Ten days, and steadily counting down. Members of our 1972 class from Burbank High School will be gathering to catch up, reminisce, trade stories...and perhaps even rebuild a few bridges that got torn down over the past 40 years.
Speaking only for myself, a part of me is like a young girl again, giggling with anticipation, while I download YouTube clips of oldies I used to listen to on my little RCA transistor radio. I'm instantly transported back, from the responsibilities of my grownup present, and I can see the faces of those around me in my classes, as if we never left that time. In that wonderful never-ending alternate reality of misty nostalgia, we are all there, and always will be.
Another part of me is pretty damned nervous.
My new dress is hanging here in my closet, my shiny sandals are sitting newly-purchased in their box, and my bling-y jewelry has been carefully chosen. The dress code on the reunion website says "dressy casual." Dressy casual...what's that anyway? From my woman's perspective, there's only one or the other, and I'm determined to go with the former, to honor my friends, my gentleman friend-escort, and, of course, this occasion. And even though I'm not a betting woman, I'd put down a serious wager that I won't be the only one who'll be "gussied up" that night. C'mon, it's our special night, for heaven's sake!
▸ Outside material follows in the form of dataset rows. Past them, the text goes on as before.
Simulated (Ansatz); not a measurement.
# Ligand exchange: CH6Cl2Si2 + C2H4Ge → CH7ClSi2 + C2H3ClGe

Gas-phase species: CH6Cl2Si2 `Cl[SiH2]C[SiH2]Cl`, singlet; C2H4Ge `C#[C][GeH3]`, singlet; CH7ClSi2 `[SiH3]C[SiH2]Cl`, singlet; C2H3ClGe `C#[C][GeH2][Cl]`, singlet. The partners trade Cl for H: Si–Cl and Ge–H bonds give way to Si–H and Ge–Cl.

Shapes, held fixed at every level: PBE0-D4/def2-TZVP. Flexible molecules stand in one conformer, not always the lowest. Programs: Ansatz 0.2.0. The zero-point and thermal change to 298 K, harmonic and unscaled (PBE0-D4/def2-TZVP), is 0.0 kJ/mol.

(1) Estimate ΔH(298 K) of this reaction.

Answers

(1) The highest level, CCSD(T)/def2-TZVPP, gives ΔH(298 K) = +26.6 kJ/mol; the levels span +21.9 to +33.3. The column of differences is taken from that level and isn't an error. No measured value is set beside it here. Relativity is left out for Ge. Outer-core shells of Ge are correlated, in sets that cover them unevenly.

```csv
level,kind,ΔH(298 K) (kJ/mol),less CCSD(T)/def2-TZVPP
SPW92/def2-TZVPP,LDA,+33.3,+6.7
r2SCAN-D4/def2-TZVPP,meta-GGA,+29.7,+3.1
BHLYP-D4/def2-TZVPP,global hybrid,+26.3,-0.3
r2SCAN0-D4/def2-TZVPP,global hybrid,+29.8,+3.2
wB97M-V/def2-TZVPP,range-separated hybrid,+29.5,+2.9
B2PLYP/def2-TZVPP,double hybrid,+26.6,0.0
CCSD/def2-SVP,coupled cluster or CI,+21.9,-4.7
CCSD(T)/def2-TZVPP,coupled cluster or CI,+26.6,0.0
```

I call this "prom night" because of the level of anticipatory energy--and because I didn't go to my 1972 prom. There were many reasons I wasn't at that once-in-a-lifetime event, and it made for one of the many regrets I've carried throughout my life.
At several points throughout this past year, and in response to various personal events, I have considered giving this reunion the go-by. Finally, I have decided that I don't want to add to the length of my "shoulda" list. The urgency of my life has gotten in the way of maintaining the importance of friendships, and perhaps reconnecting with classmates can help, in some ways, to make amends.
On August 18, I want to arrive with my heart and love. Stretching out my hands may be not only a social gesture for the evening, but a way to forge a whole new beginning.